Reputation: 11
For my class we have to create a model to predict the credit balance of each individuals. Based on observations, many results are zero where the lm
tries to calculate them.
To overcome this I created a new variable that results in zero if X and Y are true.
CB$Balzero = ifelse(CB$Rating<=230 & CB$Income<90,0,1)
This resulted in getting 90% of the zero results right. The problem is:
How can I place this variable in the lm
so it correctly results in zeros when the proposition is true and the calculation when it is false?

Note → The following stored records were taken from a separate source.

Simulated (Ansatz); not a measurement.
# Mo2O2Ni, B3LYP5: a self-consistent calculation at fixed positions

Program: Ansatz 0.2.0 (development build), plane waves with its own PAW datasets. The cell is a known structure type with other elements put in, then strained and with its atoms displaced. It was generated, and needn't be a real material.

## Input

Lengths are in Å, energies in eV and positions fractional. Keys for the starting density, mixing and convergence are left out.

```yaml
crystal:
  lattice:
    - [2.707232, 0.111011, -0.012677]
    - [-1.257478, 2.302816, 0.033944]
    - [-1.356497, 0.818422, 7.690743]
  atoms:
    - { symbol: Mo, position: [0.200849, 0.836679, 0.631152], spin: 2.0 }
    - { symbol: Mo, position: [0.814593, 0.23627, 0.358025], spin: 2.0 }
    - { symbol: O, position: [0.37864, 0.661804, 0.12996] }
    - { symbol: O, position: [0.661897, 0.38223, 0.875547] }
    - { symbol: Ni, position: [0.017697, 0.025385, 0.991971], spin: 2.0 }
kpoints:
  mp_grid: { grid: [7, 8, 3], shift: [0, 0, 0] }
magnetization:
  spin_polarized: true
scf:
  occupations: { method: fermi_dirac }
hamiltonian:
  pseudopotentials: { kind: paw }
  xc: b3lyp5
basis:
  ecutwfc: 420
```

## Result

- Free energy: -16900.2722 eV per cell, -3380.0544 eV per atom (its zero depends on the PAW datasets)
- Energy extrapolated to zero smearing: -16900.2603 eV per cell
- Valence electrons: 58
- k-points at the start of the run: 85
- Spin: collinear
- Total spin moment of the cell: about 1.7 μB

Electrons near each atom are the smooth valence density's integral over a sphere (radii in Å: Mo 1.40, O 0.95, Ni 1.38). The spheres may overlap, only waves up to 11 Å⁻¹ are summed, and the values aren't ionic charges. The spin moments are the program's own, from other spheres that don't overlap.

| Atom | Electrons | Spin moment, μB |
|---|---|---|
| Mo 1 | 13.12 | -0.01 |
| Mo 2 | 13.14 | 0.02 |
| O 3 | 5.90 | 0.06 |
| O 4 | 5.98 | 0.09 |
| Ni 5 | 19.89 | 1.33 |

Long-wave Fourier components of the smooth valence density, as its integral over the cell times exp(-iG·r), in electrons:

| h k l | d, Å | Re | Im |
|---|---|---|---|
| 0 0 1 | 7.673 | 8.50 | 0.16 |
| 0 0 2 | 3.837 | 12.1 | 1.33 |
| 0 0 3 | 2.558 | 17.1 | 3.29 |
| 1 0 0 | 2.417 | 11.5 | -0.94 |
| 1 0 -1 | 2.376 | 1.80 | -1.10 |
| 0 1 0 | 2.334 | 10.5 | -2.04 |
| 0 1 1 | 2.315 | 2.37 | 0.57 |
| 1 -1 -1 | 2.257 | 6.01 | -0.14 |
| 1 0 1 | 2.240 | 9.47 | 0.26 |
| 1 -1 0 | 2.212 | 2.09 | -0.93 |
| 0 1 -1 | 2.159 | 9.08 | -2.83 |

Something like: lm=Balzero*(Balance~.)
Upvotes: 1
Views: 172
Reputation: 226532
I think that
y ~ -1 + Balzero:Balance
might work (you haven't given us a reproducible example to try).
-1
tells R to omit the intercept:
specifies an interaction. If both variables are numeric, then A:B
includes the product of A
and B
as a term in the model.The second term could also be specified as I(Balzero*Balance)
(I
means "as is", i.e. interpret *
in the usual numerical sense, not in its formula-construction context.)
These specifications should fit the model
Y = beta1*Balzero*Balance + eps
where eps
is an error term.
If Balzero == 0
, the predicted value will be zero. If Balzero==1
the predicted value will be beta1*Balance
.
You might want to look into random forest models, which naturally incorporate the kind of qualitative splitting that you're doing by hand in your example.
Upvotes: 2